Cathedral Music: New Generation Perspectives

19-20 September 2024, Sarum College, Salisbury



Keynote Speaker

The Revd Dr Jonathan Arnold

Diocese of Canterbury, Canterbury Cathedral, University of Kent


Jonathan is a priest, musician, and author. He is currently Executive Director of the Social Justice Network in the Diocese of Canterbury, which has a portfolio that evolves in response to times of crises and includes migration and refugees, social issues of debt, hunger, homelessness, modern slavery and exploitation, the rehabilitation of ex-offenders and rural justice. He is an Honorary Research Fellow at the University of Kent, an Associate of Sidney De Hahn Centre for Arts and Health, Christ Church Canterbury University, and sings professionally with ensembles such as The Sixteen, Orlando Consort, Ora, and The Gabrieli Consort.

Jonathan was formerly Dean of Divinity and Fellow of Magdalen College, Oxford, where he was tutor in ecclesiastical history and chair of examiners for the theology faculty. He has also been Chaplain and Senior Research Fellow at Worcester College. In 2014 he co-founded a new girl choristers’ choir for Oxford, Frideswide Voices. He has published widely. His latest book is The Everyday God: Encountering the Divine through the Works of Mercy (2024). Other books include Music and Faith: Conversations in a Post-Secular Age (2019); Sacred Music in Secular Society (2014); The Great Humanists (2011) and Dean John Colet of St. Paul’s (2007).

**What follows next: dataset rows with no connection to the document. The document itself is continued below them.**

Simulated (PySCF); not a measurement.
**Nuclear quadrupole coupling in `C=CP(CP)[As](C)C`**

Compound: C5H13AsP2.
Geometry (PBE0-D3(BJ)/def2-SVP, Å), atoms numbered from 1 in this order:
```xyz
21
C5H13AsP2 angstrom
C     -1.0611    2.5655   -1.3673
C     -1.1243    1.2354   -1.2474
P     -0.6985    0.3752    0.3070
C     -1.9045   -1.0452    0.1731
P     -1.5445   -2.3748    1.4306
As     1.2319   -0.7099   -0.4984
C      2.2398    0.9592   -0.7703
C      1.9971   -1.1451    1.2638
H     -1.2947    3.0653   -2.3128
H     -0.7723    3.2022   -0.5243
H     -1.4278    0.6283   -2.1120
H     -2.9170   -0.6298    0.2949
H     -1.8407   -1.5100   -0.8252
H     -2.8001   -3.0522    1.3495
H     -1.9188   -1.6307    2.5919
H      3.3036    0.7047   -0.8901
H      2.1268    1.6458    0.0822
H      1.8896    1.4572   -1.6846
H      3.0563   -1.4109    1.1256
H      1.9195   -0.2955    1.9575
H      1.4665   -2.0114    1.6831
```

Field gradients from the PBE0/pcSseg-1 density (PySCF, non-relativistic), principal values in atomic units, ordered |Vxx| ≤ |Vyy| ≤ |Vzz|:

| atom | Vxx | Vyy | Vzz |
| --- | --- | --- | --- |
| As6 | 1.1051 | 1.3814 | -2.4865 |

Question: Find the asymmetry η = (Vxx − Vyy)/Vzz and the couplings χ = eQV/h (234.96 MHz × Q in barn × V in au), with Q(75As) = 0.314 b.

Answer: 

Spiritual Realities: Innovations in Anglican Choral Music Research

Recent research has revealed not only the continued growth of interest in traditional western sacred music but also the development of new initiatives that respond to people’s desire to experience spirituality through music. For example, the work of Kathryn King and Hanna Rijken has demonstrated, through empirical research, why Choral Evensong in the Anglican tradition appeals to so many, and exactly who is attending and listening to these services, both in England and, perhaps surprisingly, in the Netherlands, where Choral Evensong is a popular ‘new’ or ‘fresh’ expression of worship with a burgeoning English-style choral tradition in progress. Speaking from my own perspective as an Anglican priest and musician in the classical tradition, in this talk I will explore how these trends in Choral Evensong have been mapped and what conclusions have been drawn using both quantitative and qualitative data. In addition, my own research through the ‘Experience of Music’ project, as well as analysis of non-liturgical or quasi-liturgical settings of both choral and instrumental classical music, have shown that there are social, ethical, and spiritual benefits to music experience. Such spiritual experience through music can point towards, and even reveal, a reality beyond our everyday human materiality.